Threat of intellectual property theft growing rapidly

Globalisation increasing product intellectual property issues

Written by Robert Jaques

Over two-thirds of manufacturers fear the threat to their product intellectual property (IP) has grown over the past two years, new research has found.

According to the poll conducted by Aberdeen Group, almost 25 per cent of respondents say the threat has jumped "significantly" - as they develop, manufacture, and sell products globally. This findings confirm 2005 Aberdeen benchmarks in which manufacturers reported protecting product IP as the top challenge of global design.

The new study, The Protecting Product Intellectual Property Benchmark Report: Safeguarding Design IP in a Global Market, explains how common approaches to global design and manufacturing - including using unsecured emails and documents - increase IP risk.

"Among companies benchmarked, 48 per cent report lost market share, 44 per cent lost sales, 30 per cent product commoditisation, and 27 per cent lower margins because of compromised product IP," said Jim Brown, Aberdeen vice president, Product Innovation and Engineering, and report author.

"In response, over two thirds are actively pursuing improved product IP protection, with almost one third viewing this as a top-five business priority. "

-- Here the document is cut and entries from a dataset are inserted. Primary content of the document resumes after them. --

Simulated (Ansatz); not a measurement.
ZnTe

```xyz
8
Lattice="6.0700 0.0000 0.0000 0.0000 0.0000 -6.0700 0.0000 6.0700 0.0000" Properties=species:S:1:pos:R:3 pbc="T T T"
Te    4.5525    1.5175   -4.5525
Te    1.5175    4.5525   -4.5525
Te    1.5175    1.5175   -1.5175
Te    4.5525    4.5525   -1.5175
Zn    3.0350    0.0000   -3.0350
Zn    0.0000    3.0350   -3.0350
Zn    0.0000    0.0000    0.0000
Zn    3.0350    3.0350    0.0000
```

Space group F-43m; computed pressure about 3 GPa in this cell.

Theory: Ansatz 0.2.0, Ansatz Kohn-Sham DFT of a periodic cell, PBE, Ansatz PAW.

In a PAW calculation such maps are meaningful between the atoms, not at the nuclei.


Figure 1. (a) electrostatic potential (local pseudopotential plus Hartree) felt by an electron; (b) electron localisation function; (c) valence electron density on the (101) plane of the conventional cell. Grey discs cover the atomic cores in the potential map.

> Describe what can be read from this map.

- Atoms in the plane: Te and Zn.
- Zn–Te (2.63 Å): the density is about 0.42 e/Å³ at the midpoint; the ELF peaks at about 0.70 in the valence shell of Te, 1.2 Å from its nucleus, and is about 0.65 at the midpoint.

Respondent companies that were indentified as being best in class at protecting product IP were five times more likely to report significant gains in IP protection over the last two years than the poorest performers. These leaders have developed multi-faceted IP protection strategies that include IP-friendly collaboration, documenting IP discovery, legal protection, and enhanced data security.

These best in class companies were also found to support these strategies by key technologies, including general IT security, document rights management, product data management, design collaboration, design translation/degradation, intellectual asset management, document management, business process management, and electronic R&D notebooks.